Thứ Bảy, 10 tháng 5, 2014

Dave Diamond

A few weeks ago I participated in the Sit ‘n Spin monthly storytelling program. It was my first time. As I was preparing, I tried to think back to speakers I’ve heard do this sort of thing and who was the best at it? Why not learn from the best? My mind drifted back to 1990 and the KHJ Boss Radio 25th reunion at a hotel in Century City. One by one the disc jockeys gave little or long tributes (usually to themselves), and then a D.J. who had only been at the station a very short time got up to the podium and spun a tale of how he got hired. It was masterful. So funny, so descriptive, and was delivered with pitch-perfect timing. He stole the show that night. That’s the storyteller I was trying to emulate.

That was Dave Diamond.

Dave passed away last week. He was a special person and dear friend.

Disc jockeys in the ‘60s tended to be generic. They also followed rigid formats. “Time and temp” guys we called them. Dave Diamond was anything but.

Having been fired from KHJ he wound up at KBLA in Burbank. This station had a worse signal than a baby monitor. While there he pushed the envelope musically, playing long album cuts back in the days when Top 40 stations played less than 40 songs.

And he realized that radio was the medium of imagination. He could create whole worlds. Which he did. Just as Jack Benny delighted listeners in the '30s and '40s with his trips down to his private vault where he kept his money, guarded by alligators and whatnot, Dave Diamond welcomed you to the Diamond Mine. Through poetic psychedelic imagery and sheer bullshit he created this whole mythical Wonderland. And you didn’t have to take LSD to experience it!

Dave perfected his act in 1968 when he joined KFRC, San Francisco to do evenings. Not only was he imaginative and funny, he was also exciting. He kept the adrenaline pumping. One of my favorite Dave Diamond lines: “I am so glad I am not up against myself tonight the way I am COOKING!”

And playing the hits was only one of his many talents. He was a nightclub owner, concert promoter, record producer, and TV personality. The two achievement I was most impressed with back in those days: he discovered Jim Morrison & the Doors, and he won a date with Yvonne Craig on THE DATING GAME.

In later years he became a novelist. Dave has written some fantastic noir thrillers and western epics. And his poetry has won awards and been featured in numerous prestigious collections.

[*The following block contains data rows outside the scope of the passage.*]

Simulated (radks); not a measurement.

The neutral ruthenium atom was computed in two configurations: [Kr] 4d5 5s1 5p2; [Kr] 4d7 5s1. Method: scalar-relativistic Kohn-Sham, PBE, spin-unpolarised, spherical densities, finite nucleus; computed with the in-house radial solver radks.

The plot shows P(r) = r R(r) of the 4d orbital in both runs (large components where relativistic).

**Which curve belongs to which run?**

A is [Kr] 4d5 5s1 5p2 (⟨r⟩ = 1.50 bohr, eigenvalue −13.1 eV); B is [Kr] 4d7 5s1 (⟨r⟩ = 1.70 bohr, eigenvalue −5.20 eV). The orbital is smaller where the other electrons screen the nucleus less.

He taught creative writing at Black Hills State University in South Dakota, and until his recent health issues forced him to retire he was making plans for me to come up there and guest lecture. Considering how captivating he was that one time at the KHJ reunion, I can only imagine how amazing his student lectures were.

My favorite Dave Diamond story is this: I was recently at a high school reunion and spoke to a girl who once worked for him. She was 16 at the time, very pretty, and met Diamond at some event. He was looking for a personal assistant and hired her. You think you know where this is going but you don’t. Dave never propositioned her, and like I said – she was very hot. He treated her with the upmost respect, wrote her letters of recommendation, helped her get later work, and remained a trusted friend and advisor. Trust me, a disc jockey in the mid 1960’s – this was unheard of. But that’s the kind of straight up guy Dave Diamond was. And this was a side of him I would never have known had she not told me.

Dave Diamond was a master storyteller who enriched the lives of everyone who ever heard him, saw him, or read him. Thanks for the inspiration Dave, which continues to this day.